LIVE: Black Lips
Audio, 19th February 2009
For one night, and one night only, Brighton’s Audio is transformed into a 1950s school dance, filled with ‘drapes’. Bad kids, leather clad, jeans clad, excited and sweaty. It’s chaos; both band and audience are kicking up a ruckus. Beer is spilled on either side of the fence; various sorts of liquid delights are being spewed all over the place. No doubt, Atlanta’s Black Lips have rolled into town. The badass quartet has been rocking the scene since 2000, having since released four albums on always hip labels. The band is most definitely on it. With a huge following and a much-deserved respect from any half serious music fan, their sound is greatly appreciated. And that much at least is easily understood by the way in which the crowd react to their presence onstage.
After a not so impressive, but still quite “nice” support act, Black Lips waltz into a room buzzing with adolescent excitement. The stench of sexual frustration and beer hangs heavy in the air and everyone holds their breath as the band begin to tweak and fiddle with their instruments. Suddenly, the noise is out, and the drinks are spilt. A gentle shower of Foster’s douses everyone in an extra layer of dew as the band start to kick out the jams.

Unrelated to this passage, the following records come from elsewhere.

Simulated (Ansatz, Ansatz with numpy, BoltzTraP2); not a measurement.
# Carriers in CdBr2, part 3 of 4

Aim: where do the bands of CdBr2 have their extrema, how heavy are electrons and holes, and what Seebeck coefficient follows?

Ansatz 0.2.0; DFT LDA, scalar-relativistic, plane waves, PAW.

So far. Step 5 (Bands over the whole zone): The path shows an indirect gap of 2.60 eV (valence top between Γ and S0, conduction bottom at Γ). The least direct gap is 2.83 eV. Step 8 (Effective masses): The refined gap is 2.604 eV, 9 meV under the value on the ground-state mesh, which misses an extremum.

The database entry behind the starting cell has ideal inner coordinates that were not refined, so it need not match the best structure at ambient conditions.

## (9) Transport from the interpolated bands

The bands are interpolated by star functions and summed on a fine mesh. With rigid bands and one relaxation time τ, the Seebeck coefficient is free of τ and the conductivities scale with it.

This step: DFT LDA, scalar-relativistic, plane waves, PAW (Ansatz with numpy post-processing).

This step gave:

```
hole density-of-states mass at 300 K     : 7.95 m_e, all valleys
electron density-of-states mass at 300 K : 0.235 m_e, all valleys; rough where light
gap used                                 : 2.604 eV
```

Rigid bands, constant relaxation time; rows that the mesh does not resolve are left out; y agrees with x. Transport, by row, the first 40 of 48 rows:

The set is a real pleasure: a selection of golden oldies from the first three albums, which get bodies flinging, flying through the air. New single to be released, ‘Short Fuse’, off forthcoming album ‘200 Million Thousand’, has the obvious effect of new material, although a fair few fans mutter along to some of the lyrics. ‘Starting Over’, another newbie, is played, and the audience like it. A lot. It has a charm, a teen charm, which could perhaps explain its taking over the young bods in the crowd. However, it is clearly tracks off their most celebrated album yet, ‘Good, Bad, Not Evil’, that send the crowd into an insane mosh of folie and ecstasy. A slower rendition of ‘O Katrina’ is greatly appreciated, and when the first chords of ‘Bad Kids’ come into play, a solid wave of emotion takes hold of the room.
Maybe it’s their “give a fuck?” attitude, maybe their good looks, or maybe it’s just that what they do, they do bloody well. Whatever it is, it’s in us, and it don’t have no name.